McHale V660 making waves on South Head, Kaipara
Just 13km beyond Helensville and on the South Head Peninsula is the home of Caleb Jackson Contracting. Caleb’s dad Bruce has a dairy farm out there and when Caleb left school, instead of becoming a builder as planned he completed 3 km of wetland fencing.
He then started share farming and went baling with his Dad’s conventional baler. Caleb initially baled for his uncle and friends. Three years later his customer base had grown and he bought his first round baler. Three years after that, a new McHale V660 MK2 baler was purchased. Through word-of-mouth his reputation grew.
“Customers really liked the McHale bales and were prepared to pay a bit more for them because of their quality and density,”
Hay and silage is Caleb’s main business, but he offers a full range of contracting activities including drilling with his 2 Aitchison drills, ground work with his new Maschio 3m power harrow as well as mulching, and still some contract fencing.
He said, “If we want to do something on the farm we buy machinery to do it, then the word gets around and we find we are providing the service to other farmers in the area.”
Growing fodder has always been of interest to Caleb. “We are doing a few weird things with cropping on the farm,” he said.
“In recent years we’ve been really struggling to grow good tucker, particularly providing for the harsh times. After several years of trialing all sorts of “hippie mixes” over winter and summer, we can actually justify spending money on growing this mixed herb filled fodder. I’ve got pretty excited about it.”
“We’ve planted a variety of mixes including anything up to 24 species. Some years we notice that one type will do well, another year something else seems to cope better. So by putting in a tried and tested mixture we always have feed on the ground, even in the driest years.”
“When the ground comes out of that, we will put it into a more permanent grass dominant base. But the end product has still got a cross-section of the hippie mix amongst the clover and grass, adding mixed herbs to the fodder.”
“It’s a very long summer if monoculture has provided you with one crop that hasn’t worked,” he said.
His new McHale V660 baler is the second he has owned. The new one is simply smoother, quicker and just as reliable as the old one. It copes brilliantly with the vagaries of baling the hippie mixes, but above all, makes reliably dense bales.
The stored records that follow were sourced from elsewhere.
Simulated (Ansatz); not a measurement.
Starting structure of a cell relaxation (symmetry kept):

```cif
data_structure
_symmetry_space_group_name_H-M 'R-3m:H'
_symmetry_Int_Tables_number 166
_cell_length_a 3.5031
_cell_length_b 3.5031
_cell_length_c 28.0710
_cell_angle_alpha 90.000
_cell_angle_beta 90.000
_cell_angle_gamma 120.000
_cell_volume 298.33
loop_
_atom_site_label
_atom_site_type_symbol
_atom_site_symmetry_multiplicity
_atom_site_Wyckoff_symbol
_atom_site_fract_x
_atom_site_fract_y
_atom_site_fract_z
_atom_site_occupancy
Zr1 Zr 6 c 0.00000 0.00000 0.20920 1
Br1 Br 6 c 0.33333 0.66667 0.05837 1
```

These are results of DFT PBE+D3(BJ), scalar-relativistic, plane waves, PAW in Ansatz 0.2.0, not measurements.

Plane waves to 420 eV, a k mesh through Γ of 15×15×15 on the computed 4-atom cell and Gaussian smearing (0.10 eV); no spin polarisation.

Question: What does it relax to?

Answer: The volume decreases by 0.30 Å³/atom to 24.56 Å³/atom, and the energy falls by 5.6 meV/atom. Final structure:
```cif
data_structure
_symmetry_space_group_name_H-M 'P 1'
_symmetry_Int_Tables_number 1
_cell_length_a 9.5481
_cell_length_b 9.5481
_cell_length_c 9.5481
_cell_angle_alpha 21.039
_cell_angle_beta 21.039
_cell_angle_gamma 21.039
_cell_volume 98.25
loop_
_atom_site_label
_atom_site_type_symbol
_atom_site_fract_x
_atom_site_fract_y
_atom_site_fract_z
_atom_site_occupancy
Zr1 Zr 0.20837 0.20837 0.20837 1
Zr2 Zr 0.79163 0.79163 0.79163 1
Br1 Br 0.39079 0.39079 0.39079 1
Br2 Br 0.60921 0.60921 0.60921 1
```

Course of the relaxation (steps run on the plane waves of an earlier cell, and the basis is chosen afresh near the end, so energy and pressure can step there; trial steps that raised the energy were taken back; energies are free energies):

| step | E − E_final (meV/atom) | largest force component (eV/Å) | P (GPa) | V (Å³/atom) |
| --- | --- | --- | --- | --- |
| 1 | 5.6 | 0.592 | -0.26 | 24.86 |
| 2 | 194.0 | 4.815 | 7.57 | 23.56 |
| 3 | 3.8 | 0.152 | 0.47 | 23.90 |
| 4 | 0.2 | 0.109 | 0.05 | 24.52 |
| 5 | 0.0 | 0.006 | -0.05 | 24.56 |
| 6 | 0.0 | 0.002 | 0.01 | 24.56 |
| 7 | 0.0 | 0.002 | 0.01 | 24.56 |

Caleb said, “It’s speed and reliability have led us to go from 100 bales a day to 300 on a big day, without missing a beat. Everything about it is simple and easy, maintenance is minimum and it simply keeps going.”
For contractors it’s all about speed and reliability, so service from purchase to trade is important. The Auckland branch of Power Farming was quick and reactive to Caleb’s enquiry. As Kevin was previously a contractor, Caleb felt he was able to give really good, knowledgeable advice.
Its no secret that the next item on his shopping lists is a McHale Orbital wrapper to replace his current 9-year-old McHale.
“It’s not that it’s not working great, it never skips a beat, but the Orbital’s speed will give us more options. We are hoping productivity will improve and the guy on the wrapper won’t always be the last one home.”
There is no doubt that Caleb Jackson Contracting is making waves out on South Head peninsular providing quality baleage as well as new thinking about fodder crops on the Kaipara Harbour.